Another threat to local youth justice

Howard Williamson
Tuesday, August 11, 2009

Jack Straw's proposal to send in "experts" to take over failing youth offending teams (YOTs), contained in last month's progress report on the Youth Crime Action Plan, flies in the face of a fundamental principle of the youth justice system after it was reformed in 1998. Straw himself was paradoxically the pioneer of those reforms.

The principle was that youth justice services in the community should be co-ordinated and delivered through a statutory partnership of local agencies: social services, police, education, probation and health. Performance management has been overseen by the Youth Justice Board, with both iron fist and velvet glove measures to cajole and encourage better practice at the local level. But at no time so far has there been recourse to central government direction, control or intervention in the business of local delivery.

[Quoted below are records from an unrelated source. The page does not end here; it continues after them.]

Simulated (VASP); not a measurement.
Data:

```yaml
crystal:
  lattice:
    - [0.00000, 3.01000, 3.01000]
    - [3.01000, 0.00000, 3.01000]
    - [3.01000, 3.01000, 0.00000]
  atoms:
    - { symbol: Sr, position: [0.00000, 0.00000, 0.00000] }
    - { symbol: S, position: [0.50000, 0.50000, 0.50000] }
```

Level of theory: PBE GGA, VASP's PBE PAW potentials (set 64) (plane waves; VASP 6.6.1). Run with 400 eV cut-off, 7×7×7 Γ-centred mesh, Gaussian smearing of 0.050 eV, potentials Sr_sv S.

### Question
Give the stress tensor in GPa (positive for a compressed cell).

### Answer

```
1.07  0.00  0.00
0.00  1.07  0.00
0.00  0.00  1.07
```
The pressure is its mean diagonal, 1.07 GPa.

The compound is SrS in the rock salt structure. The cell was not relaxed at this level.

Not that the idea hasn't been mooted before. There has, almost from the start, been disquiet about the contributions of some of the statutory partners to the local resource, which has damaged local effectiveness. Health and probation services have been notable culprits. The capacity of central government to dictate to health has been limited. But with probation, since the inception of the National Offender Management Service (NOMS) there has been more scope for manoeuvre.

Notional levels of acceptable probation contributions, in terms of people and money, were set on the basis of work undertaken by the Probation Service when this responsibility was transferred to YOTs. The demands of these responsibilities rapidly changed leaving a shortfall in resource for YOTs. Yet annual revisions to probation contributions would have been an absurd administrative burden and so the initial arrangements remained the benchmark. Inevitably, disquiet set in.

NOMS provided an opportunity for revision and review of probation contributions. A logical approach to producing a better deal across the board for YOTs would have been to take some of the NOMS budget and hand it out to YOTs. This idea had many merits but its critical defect would have been that it levered authority and influence away from local self-determination. It was ultimately rejected on these grounds: it might have been the start of a slippery slope.

That problem now rears its head again with Straw's proposals, which are likely to become legislation soon. With new arrangements for local governance both in England and Wales, the challenge is to ensure that youth justice arrangements at the local level command sufficiently high political and managerial support. Supporters of the new sanctions will argue, no doubt, that elected members and chief executives will wish to avoid being "named and shamed". Opponents, however, will say that when expectations are heaped on already stretched local government resources to take more responsibility for ever more complex youth justice policy and practice, this is an unnecessary and wanton attack on local democracy.

Howard Williamson is professor of European youth policy at the University of Glamorgan.